Think about it: A top representative of an administration trying to convince the American people that the border is as secure as it’s ever been, as Homeland Security Secretary Janet Napolitano claims, coming perilously close to encountering the truth.
But on this Sunday, the truth about border security was written on the sky, literally. Throughout the day, we saw plumes of white smoke billowing off the Chiricahua Mountains, some 50 miles to the northeast.
As of our Tuesday, June 15, deadline, the Horseshoe fire had consumed 2,720 acres in the Chiricahua Wilderness and has cost $8.1 million.
The Forest Service says the fire is human-caused and under investigation. However, the investigation will probably end there. No blame will be set.
There had been no lighting on May 26, the fire’s start date, and the probable ignition point is on one of the main smuggling trails in the Chiricahuas, eight-tenths of a mile north of an alien camp at Burro Springs.
And only two weeks before the Horseshoe fire began, there was another fire eight-tenths of a mile northeast of Burro Springs, but this one was quickly extinguished, says Bill Wilbur, head of Portal Fire and Rescue.
Two years ago, I hiked the trail into Burro Springs to photograph the garbage-filled camp. It was clear then that illegals make heavy use of that landscape, and they still do.
We can leave room for a sliver of doubt as to the culprits here, but circumstances strongly suggest it was illegal aliens. They set borderland fires regularly—to signal for rides, for rescue, to cook food, to dry clothes—and some get out of control.
Anna Magoffin, who lives on the east end of Geronimo Trail, has had six fires on her ranch in the last year, several of which she believes were set by smugglers heading back south; they were within sight of the Mexican line when they set them.
This is a land where logic seems to get flipped, and what you think should be true isn’t at all. The border road, for example, is blocked by about 23 miles of vehicle barriers, intended to stop drug drive-throughs. They look formidable.
But mostly, they’ve accomplished the opposite, says Magoffin. “The smugglers now have access to open range across our ranch they didn’t have before,” she says. “I call it the ‘super road.'”
To bring equipment in, the feds had to build the border road. Now, after ramping over the barriers, a fairly common occurrence, smugglers can drive east or west on the fancy, new road, looking for access north to the trail. They usually find it along Magoffin’s fence lines.
She had one drive-through per year before the barriers. Now she has 20.
You hear an expression out on GTR—the cartel scouts are high-pointing us. It means they’re on hilltops watching residents and Border Patrol as the scouts guide mules north.

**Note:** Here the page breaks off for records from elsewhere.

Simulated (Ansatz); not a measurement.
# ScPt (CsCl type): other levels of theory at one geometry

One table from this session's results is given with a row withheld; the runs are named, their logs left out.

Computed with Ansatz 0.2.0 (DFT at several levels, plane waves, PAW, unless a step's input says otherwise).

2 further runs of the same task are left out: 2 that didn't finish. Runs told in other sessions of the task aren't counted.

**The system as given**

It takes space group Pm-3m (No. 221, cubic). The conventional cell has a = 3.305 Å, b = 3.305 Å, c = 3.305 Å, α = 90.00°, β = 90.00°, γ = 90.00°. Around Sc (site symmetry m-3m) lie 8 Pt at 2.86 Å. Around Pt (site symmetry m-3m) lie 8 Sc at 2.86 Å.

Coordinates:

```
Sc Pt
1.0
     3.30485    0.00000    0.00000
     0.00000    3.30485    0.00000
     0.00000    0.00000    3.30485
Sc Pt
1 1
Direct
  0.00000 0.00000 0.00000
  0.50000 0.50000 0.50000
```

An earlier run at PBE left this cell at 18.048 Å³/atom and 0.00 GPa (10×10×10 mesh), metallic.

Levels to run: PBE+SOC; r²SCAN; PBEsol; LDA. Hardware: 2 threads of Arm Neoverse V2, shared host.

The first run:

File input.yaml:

As we drove east, trying not to look at the smoking Chiricahuas, I scanned the nearby hills looking for signs of them, maybe a glint of sunlight off a radio. Nothing.
But they leave trash and other evidence. In April, I photographed international monument marker 79, and back then, it was clean. By Sunday, it had been spray painted with the word putos, a Spanish slur meaning queer.
It seems incongruous that urban gangsters would cross this terrain. But they do.
On May 8, an illegal broke into Bill Snure’s ranch in Skeleton Canyon, 48 miles northeast of Douglas, and stole food that the thief intended to take to drug backpackers at nearby Apache. Before walking off, he spray-painted Snure’s garage with gang graffiti.
A common complaint here is that Border Patrol should be on the border, not miles back. On this day, we saw lots of agents, possibly evidence that Border Patrol is changing tactics. But that might be optimistic.
On May 6, during a conference call with Cochise County ranchers arranged by Congresswoman Gabrielle Giffords, residents asked T.J. Bonner, head of the National Border Patrol Council, about putting agents right on the border.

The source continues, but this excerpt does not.